Adaptive Reuse Will Create Housing in a Suburban Texas Strip Mall
Written by Diana Ionescu @aworkoffiction
A developer is reimagining a strip mall property as a mixed-use complex with housing and retail.
The Wheatland Plaza shopping center in Duncanville, Texas. | Google Maps / Duncanville, Texas
A strip mall redevelopment project in a small Texas town shows how excess parking can be repurposed to create new housing.
According to a piece by Tiffany Owens Reed for the Parking Reform Network, the adaptive reuse project is a partnership between an incremental real estate developer and Habitat for Humanity, which will build 16 affordable townhouse units on the site. “The properties will provide not just an opportunity to own a home for residents, but also a chance to save money on car ownership by locating them in a more central part of the city with better access to shops, amenities and jobs.”
Explaining his approach to incremental development, developer Monte Anderson offers a few pointers: work in your own backyard; embrace the value of small projects; and embrace partnerships.

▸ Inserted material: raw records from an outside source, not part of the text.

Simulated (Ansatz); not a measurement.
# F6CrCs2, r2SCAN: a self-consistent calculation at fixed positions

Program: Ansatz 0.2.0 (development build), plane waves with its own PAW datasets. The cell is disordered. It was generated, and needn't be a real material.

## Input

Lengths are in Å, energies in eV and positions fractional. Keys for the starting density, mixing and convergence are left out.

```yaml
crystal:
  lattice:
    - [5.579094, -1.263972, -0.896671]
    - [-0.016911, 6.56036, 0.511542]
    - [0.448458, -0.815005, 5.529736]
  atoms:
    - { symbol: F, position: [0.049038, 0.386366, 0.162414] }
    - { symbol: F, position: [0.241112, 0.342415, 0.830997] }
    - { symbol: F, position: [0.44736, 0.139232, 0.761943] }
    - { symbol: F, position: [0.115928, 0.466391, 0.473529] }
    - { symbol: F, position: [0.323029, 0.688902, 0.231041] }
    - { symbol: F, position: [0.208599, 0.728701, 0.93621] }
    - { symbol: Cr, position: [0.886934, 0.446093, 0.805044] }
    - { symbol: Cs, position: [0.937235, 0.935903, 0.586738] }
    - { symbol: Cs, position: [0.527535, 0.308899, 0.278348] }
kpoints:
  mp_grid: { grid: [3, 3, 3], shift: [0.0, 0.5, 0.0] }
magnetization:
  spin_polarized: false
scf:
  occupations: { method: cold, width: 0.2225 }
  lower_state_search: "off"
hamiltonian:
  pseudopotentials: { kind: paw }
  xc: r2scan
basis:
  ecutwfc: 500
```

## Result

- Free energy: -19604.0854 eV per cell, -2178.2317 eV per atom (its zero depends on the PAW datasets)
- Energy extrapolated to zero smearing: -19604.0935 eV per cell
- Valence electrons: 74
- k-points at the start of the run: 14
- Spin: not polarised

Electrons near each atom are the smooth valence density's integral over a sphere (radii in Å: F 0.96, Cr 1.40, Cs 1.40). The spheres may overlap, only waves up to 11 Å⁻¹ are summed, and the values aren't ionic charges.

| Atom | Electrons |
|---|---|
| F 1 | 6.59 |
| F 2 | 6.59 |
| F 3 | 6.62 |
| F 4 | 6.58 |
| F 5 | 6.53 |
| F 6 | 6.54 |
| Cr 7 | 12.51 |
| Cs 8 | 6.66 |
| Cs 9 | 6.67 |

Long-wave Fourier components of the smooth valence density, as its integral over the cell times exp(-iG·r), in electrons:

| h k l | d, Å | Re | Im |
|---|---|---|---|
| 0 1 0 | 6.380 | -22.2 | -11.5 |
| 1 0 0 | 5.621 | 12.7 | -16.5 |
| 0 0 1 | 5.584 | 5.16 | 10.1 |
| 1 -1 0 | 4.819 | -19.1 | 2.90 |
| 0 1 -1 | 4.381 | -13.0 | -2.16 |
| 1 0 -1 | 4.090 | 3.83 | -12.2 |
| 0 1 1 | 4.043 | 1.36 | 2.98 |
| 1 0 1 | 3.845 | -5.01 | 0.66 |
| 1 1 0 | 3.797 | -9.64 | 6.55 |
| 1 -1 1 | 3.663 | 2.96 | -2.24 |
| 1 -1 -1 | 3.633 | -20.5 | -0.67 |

A proposed Texas state bill, Senate Bill 840, could make it easier to do this type of development by allowing property owners “ to build mixed-use and multifamily housing by-right on land they own in commercial and retail districts.” For now, according to Anderson, “Coordinating with other property owners adjacent to the parking lot and securing the necessary platting, infrastructure, financing and approvals are tasks for only the most persistent. But with the right partnerships and with city leadership willing to collaborate and see the adaptive reuse as a long-term investment in its own financial future, it just might be possible.”